Jason Arber

Jason is a designer, director, animator, musician, writer, scientist, philanthropist and whicker-bottom chair repairer. A skilled musician, Jason can play cello, french horn, triangle, spoons and banjo to international concert standards. Jason is the recipient of both the Rumford Medal and the Kyoto Prize for contributions to science. His "Shoelace Theory" is now widely accepted as solving some of the previously intractable problems in particle physics.

A noted writer, Jason's collection of poems, entitled “Milky Breath” has garnered glowing reviews, with the Times Literary Supplement describing it as “Unbelievable... [Jason] has what can only described as a unique style.” In 2008 his short story “Velvet Pocket” won the Dayton Literary Peace Prize and his novel, “Under the Quilted Stars” narrowly missed the Booker Prize shortlist.

As a humanitarian, Jason has been deeply involved in negotiating peace treaties in the Middle East. His unique perspective on the growing problems has been been dubbed “the only realistic solution” by the press. Jason's approach is now taught in universities as the “Arber-Weber Protocol” as it built on solutions first mooted by Ernest Weber in his groundbreaking 1963 work, “Palestine: Looking Deeper.”

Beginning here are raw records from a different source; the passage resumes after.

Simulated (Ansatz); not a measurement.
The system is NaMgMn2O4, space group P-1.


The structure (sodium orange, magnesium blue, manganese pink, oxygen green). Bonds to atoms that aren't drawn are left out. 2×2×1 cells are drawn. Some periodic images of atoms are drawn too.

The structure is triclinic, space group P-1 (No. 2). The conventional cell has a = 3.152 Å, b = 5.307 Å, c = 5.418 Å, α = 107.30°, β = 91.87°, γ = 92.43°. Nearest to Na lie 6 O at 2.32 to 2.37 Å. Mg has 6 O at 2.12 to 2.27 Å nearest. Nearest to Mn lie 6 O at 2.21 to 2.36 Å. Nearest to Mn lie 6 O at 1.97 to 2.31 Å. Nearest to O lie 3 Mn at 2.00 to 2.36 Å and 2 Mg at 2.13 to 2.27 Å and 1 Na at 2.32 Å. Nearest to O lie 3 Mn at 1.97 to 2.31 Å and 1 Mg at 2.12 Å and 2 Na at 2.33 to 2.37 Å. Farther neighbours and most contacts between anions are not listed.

But it is perhaps in the visual arts where Jason has made his biggest mark. In 2008, he unveiled the first new colour to be added to the spectrum since Hanso Lindsay's controversial new colour "flert" in 1987. Marking the occasion, David Hockney remarked that that it had become an instant favourite in his colour palette, and, by juxtaposition, gave even tired colours an unexpected richness. “Why no-one has created this colour before now is a mystery,” Hockney told Granta magazine. “It's to Mr Arber’s great credit that he was able to create this colour and bring it before a wider audience.”

Thanks to this and his other contributions to the fields of painting, sculpture and freestyle rapping, Jason was awarded an honorary degree from the Royal College of Art. They join The University of Dundee, Queens College Oxford and the London School of Economics who have all bestowed the honour on Jason.